Just when I thought I had seen all the dumbest things, along comes something even dumber.
We were going through the revisions suggested by the judge in the separation agreement. The amounts are from their legal pads transcribed to Excel. In addition to all the errors I mentioned previously, he made a new one today. While copying the numbers from the spreadsheet and inserting them into the separation agreement, he forgot one.
We were nearly done with a 45 minute review and he finally noticed it was missing. Of course it was a glaring error, it meant that after some equalizing property transfers, I owed my wife nothing. He forgot her separate property contribution to the house, $12K that I owed her.
I honestly think that if he hadn't caught it, my wife's lawyer, who is even worse at math, wouldn't have caught it either, she just wants to cut and run.
Honest mistake ? No stupid mistake !
Spreadsheets were meant to prevent errors and to group common items. The first rule of accounting is no commingling of funds. There is a reason why they are so anal about that, it makes it easy to screw up. He had a column for separate property, fine, but he did not distinguish between separate property owed vs already in that person's procession. The $12K contribution was owed. Columns on a spreadsheet are cheap. If he had not commingled owed vs controlled the $12K would stick right out. You simply tally all owed separate property into the final totals. He didn't. He was remembering to copy it.
How did I catch it? Simple, I got a copy of his .xls file and used that as input, then made a new sheet with formulas from his input. As he changed his "non-formula" sheet, my sheet continued to calculate. I also use the auditing toolbar to trace formulas to ensure they are including all relevant input.

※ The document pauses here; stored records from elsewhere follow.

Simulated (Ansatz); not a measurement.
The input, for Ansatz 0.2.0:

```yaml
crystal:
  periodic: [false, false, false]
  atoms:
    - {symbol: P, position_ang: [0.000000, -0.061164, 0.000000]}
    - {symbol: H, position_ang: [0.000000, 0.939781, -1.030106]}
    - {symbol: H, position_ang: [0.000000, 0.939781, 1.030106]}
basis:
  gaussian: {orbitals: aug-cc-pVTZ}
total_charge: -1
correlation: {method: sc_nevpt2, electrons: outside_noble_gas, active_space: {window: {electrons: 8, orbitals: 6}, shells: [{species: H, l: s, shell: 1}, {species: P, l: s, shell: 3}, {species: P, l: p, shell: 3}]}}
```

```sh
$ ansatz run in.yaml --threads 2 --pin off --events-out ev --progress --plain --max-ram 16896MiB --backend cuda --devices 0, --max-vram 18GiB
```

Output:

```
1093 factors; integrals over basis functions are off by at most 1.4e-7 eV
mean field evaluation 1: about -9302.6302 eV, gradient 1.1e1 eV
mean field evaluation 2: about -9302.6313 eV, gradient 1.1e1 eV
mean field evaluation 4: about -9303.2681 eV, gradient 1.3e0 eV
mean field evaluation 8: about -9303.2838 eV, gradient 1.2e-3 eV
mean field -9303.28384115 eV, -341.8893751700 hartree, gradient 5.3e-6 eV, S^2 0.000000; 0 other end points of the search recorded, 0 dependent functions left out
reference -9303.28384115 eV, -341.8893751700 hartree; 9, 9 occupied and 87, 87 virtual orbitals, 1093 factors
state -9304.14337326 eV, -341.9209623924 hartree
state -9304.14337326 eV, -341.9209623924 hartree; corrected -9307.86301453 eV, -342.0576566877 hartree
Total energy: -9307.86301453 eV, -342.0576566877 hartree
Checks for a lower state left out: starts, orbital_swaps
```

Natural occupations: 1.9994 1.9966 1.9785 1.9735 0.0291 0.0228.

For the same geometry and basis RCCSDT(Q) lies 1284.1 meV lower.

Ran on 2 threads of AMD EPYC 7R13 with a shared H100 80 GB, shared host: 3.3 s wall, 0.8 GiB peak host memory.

My 2nd grade son is using Excel in school, producing bar and pie charts. Why can't someone charging $300 / hour do that?
But here's the best part, I couldn't help myself, after he found his error, I said, "I'm sorry I have accepted the agreement as you presented, I don't agree with that change." I was being somewhat sarcastic and I wanted him to understand the gravity of the error. Then I said, "In lieu of some of your fees, I'd be happy to come to your office and provide some useful instruction and templates to avoid this error in the future."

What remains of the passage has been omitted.